Eight months after two Florida teenagers disappeared on a fishing trip in 2015, an iPhone recovered from the pair's recently discovered boat might yield answers as to their fate. And Apple is reportedly willing to help.
What appears to be an iPhone 6, belonging to missing 14-year-old Austin Stephanos, was found in a compartment on board a small fishing craft discovered 100 miles off the coast of Bermuda in March, reports ABC News. Two days ago, U.S. Coast Guard and Florida Fish and Wildlife Conservation Commission officials confirmed the vessel to be the same boat carrying Stephanos and Perry Cohen, also 14, when they went missing last summer, according to a CNN report.
On July 24, 2015, Stephanos and Cohen embarked on a fishing trip off the coast of Jupiter, Florida, never to return. An exhaustive air and sea search spanning 50,000 nautical miles turned up the teens' 19-foot single-engine craft floating adrift two days after they went missing, but no bodies were found. Before the Coast Guard was able to return with a salvage team, the boat again disappeared, this time due to a faulty data buoy.
Norwegian supply ship Edda Fjord rediscovered the small sporting vessel with Stephanos' iPhone on March 18.

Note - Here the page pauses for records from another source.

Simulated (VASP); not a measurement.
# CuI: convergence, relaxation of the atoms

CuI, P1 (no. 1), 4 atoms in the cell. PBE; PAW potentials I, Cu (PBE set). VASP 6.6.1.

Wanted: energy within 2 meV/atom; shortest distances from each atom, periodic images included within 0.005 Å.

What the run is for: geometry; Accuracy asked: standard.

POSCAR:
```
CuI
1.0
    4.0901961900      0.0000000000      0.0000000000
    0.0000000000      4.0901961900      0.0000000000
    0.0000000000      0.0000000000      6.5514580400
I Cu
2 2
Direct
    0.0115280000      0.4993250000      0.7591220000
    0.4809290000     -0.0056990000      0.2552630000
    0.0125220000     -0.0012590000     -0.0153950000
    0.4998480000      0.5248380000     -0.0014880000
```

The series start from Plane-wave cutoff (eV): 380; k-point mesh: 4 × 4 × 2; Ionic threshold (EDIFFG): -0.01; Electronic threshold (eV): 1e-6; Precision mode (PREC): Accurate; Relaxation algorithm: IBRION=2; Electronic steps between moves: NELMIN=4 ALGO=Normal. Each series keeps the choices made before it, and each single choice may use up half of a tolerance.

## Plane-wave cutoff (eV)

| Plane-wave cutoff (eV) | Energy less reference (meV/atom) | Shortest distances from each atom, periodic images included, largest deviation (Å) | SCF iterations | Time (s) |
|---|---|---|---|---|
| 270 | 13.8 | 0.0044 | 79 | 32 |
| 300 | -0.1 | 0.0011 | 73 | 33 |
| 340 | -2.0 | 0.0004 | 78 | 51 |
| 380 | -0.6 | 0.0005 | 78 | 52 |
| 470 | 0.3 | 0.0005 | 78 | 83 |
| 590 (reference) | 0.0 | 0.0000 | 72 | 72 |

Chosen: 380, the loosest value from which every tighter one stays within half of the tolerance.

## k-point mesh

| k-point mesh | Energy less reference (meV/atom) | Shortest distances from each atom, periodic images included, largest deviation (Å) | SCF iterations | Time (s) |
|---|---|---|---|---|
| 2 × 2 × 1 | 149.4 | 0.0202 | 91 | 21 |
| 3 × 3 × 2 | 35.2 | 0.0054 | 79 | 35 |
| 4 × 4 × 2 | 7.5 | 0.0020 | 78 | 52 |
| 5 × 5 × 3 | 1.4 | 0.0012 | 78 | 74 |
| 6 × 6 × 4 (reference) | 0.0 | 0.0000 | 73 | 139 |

According to Austin's father, Blu Stephanos, Apple has been in contact about the iPhone and "seems willing to help us try to get the phone operational again. That would be the first order of business, since Austin's phone has been submerged in salt water for over eight months."
After unsuccessful attempts to access their son's iCloud backup — the auto-backup feature was never activated — the Stephanos family is now looking to the salt water-damaged iPhone for clues or even a final message Austin might have left behind. Salvaging data from a damaged device, especially one subjected to months of corrosive salt water, is no mean feat, but those involved are hopeful the recovered iPhone can be repaired.
"Every IT professional that I've contacted warned me that there is a very, very slim chance that anything can be recovered from this phone...but I'm not giving up hope," Stephanos said.
Media reports attempt to connect Apple's action, or supposed promise for action, to the company's high-profile fight over encryption. Likening the two issues is premature at best. Whether Stephanos' iPhone is passcode protected is unclear, and even if it is, Apple's own security guidelines allow the company to provide assistance in emergency situations. It should also be noted that the ruleset cited by certain media outlets is applicable to government data requests, not necessarily private parties.